“I think it’s important that we listen to voices that have not been heard, whether it’s (because of) race or religion or sex,” Lawyer says. “There are so many female composers out there—so many. So there’s no excuse. If you’re not doing that, you’re ignoring half the population.”
“I don’t believe in being pedantic about it. I don’t think it does anybody any good if you’re slapping (a piece) on there just because someone is female. You find the best person for the job.”
The panorama will extend all the way back to the mid-1800s. The Nov. 17 all-female program centers on the half-hour Symphony No. 3 by Louise Farrenc, a Frenchwoman who was celebrated as a pianist beginning in the 1820s.
Farrenc’s creative side came out first in keyboard works she created for her own use. Robert Schumann, who doubled as a critic when he wasn’t composing, saluted a Farrenc theme-and-variations: “One must fall under their charm,” he wrote, “especially since a subtle aroma of romanticism hovers over them.” Farrenc branched out into vocal, chamber and orchestral works—such as the Symphony No. 3, whose turbulence and yearning lyricism deliver some of the same romanticism that struck Schumann.
“To me, it stands with Haydn and Mozart,” Lawyer says. “It’s so beautiful and well-done. … It has the weight and stance to stand next to (music by) the great composers.”
From England in the early 1900s comes Ethel Smyth, a composer, novelist and suffragist whose works earned her the royal honor Dame of the British Empire. The fiery Overture from her opera The Wreckers will ring out Feb. 23, 2019, in a program led by Brett Mitchell. The onetime Houston Symphony assistant conductor, who now leads the Colorado Symphony, will be making his ROCO debut.
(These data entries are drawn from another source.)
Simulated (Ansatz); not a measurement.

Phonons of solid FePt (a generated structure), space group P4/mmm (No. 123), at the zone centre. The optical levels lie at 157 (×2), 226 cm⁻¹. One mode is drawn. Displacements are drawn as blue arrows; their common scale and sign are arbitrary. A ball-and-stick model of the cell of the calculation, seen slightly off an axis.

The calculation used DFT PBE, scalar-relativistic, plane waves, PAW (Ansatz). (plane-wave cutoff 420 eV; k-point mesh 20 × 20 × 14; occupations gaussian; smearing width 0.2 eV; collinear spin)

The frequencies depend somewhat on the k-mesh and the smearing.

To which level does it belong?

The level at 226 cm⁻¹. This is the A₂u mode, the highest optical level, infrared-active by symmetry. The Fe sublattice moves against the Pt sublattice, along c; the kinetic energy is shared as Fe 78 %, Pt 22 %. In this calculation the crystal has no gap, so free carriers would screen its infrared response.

The parade of female composers will of course lead up to a few who are busy today. The Nov. 17 program will include works by Britain’s Anna Clyne—who will create a new work for a future ROCO season—and Los Angeles composer Heather Schmidt. Schmidt’s Solitaire, a ROCO commission having its world premiere, will live up to its title by spotlighting concertmaster Scott St. John alone.
Schmidt herself will take the stage alongside Lawyer, former Houston Ballet dancer Lauren Anderson and others in a new ROCO venture. Concert and Conversation, Nov. 16 at MATCH, will be a panel discussion and mini-concert—with the entire chamber orchestra, that is—titled Women in the Arts.
“I struggle with the fact that our world even needs a panel with this title,” Lawyer says. Nevertheless, “I know the many unique voices and contributions of women need a platform and a microphone, and perhaps a megaphone, to be inserted in conversations … to which they are still not invited.” Lawyer wants to bring back Concert and Conversation occasionally
As Schmidt’s new Solitaire attests, ROCO’s focus on women hasn’t upstaged its longtime commitment to commissions. Men, too, are part of this picture. Erberk Eryilmaz, a Turkish native working toward a doctorate in composition from the Shepherd School of Music, will compose The Wrestler. The work, premiering May 4, 2019, will depict Koca Yusuf, an internationally-known Turkish athlete who competed in a historic 1898 match in New York’s Metropolitan Opera House.
ROCO’s audience will relive another historic battle via Canadian Maxime Goulet’s Checkmate. Premiering Sept. 21 and 22 in the orchestra’s season opener, it will use music and video to bring back the 1996 man vs. machine confrontation between chess master Garry Kasparov and IBM’s “Deep Blue” computer. The match will unfold onscreen, move by move, in tandem with the music.
Composer Goulet “made a (musical) motif for every character on the chessboard,” Lawyer says. “As it gets more and more complicated, it’s so busy! But it’s a great piece—it’s still so clear.”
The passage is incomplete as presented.